One was the Mauro-Roman Kingdom in North Africa from about 429-578.

In one inscription King Masuna described himself as Rex gentium Maurorum et Romanorum, King of the Moorish and Roman Peoples", which indicates his realm was a sort of a Roman rump state.

https://en.wikipedia.org/wiki/Mauro-Roman_Kingdom1

In another rump state, the Kingdom of the Aures, King Masties ruled from about 426-494 or 449-516; an inscription claims that he ruled for 67 years as a Dux - military leader or duke - and for 40 or 10 of those years as Emperor of "Romans and Moors". A title that reminds me of the Bulgarian title of "Emperor of the Bulgarians and the Romans" or of Stefan Dushan's title of "Emperor of the Serbs and the Romans".

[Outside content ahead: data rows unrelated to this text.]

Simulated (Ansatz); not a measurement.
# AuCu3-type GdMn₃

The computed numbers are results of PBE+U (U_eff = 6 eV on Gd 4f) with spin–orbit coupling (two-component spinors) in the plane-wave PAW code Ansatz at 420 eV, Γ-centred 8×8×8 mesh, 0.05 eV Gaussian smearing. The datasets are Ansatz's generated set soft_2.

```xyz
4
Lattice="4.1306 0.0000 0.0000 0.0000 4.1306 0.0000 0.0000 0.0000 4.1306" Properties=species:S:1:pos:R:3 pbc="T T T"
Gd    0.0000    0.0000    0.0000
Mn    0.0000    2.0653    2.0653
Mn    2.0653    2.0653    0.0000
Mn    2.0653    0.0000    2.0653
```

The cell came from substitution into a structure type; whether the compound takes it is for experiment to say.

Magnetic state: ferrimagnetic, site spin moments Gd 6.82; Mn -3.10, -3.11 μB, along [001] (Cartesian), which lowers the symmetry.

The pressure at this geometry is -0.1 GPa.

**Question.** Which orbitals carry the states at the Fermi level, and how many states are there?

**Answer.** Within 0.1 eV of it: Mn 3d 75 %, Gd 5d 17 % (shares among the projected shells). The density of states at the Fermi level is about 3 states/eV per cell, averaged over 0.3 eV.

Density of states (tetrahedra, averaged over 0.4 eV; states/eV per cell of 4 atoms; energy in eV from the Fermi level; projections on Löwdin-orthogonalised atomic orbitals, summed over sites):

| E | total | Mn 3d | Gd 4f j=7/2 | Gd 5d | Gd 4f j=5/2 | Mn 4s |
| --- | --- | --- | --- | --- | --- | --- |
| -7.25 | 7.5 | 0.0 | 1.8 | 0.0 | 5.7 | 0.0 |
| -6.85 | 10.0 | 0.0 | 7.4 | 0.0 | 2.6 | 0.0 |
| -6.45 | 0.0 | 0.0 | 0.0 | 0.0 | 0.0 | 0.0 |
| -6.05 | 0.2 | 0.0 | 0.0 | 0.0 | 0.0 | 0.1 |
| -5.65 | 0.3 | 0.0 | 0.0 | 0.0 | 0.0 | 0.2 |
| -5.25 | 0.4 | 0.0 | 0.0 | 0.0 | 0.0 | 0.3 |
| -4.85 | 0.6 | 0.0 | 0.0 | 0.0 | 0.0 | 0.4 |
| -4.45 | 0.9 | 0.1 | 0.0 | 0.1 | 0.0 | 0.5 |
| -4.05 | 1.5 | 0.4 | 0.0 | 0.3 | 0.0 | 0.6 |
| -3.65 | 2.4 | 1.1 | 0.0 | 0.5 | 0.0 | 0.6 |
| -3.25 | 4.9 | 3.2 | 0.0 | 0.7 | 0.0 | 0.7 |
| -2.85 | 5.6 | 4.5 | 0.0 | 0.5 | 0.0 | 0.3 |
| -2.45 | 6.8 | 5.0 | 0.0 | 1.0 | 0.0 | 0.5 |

https://en.wikipedia.org/wiki/Masties2

Some of those Roman-Berber rump states may have been conquered by the Kingdom of the Vandals. The Roman Empire reconquered much of North Africa in the Vandalic War in 533.

In the 570s King Garmul of the Mauro-Roman Kingdom attacked Roman Africa and in 577-579 he was defeated and killed. Part of the Mauro-Roman Kingdom was annexed to the Roman Empire and other parts became as many as eight successor kingdoms which might be considered Roman rump states to some degree.

https://en.wikipedia.org/wiki/Kingdom_of_Altava3

These states were gradually conquered and/or converted to Islam during the invasions of North Africa by the Caliphate from about 647 to 698.

A Queen Dihya (died c. 700) was a famous leader of resistance to the Muslim invaders of Africa.

https://en.wikipedia.org/wiki/Dihya4

And of course there were a number of Romano-British states in Britain after 411. The Anglo-Saxon invaders of Britain didn't complete their conquest of those Romano-British states until the conquest of Gwynedd in 1282/83.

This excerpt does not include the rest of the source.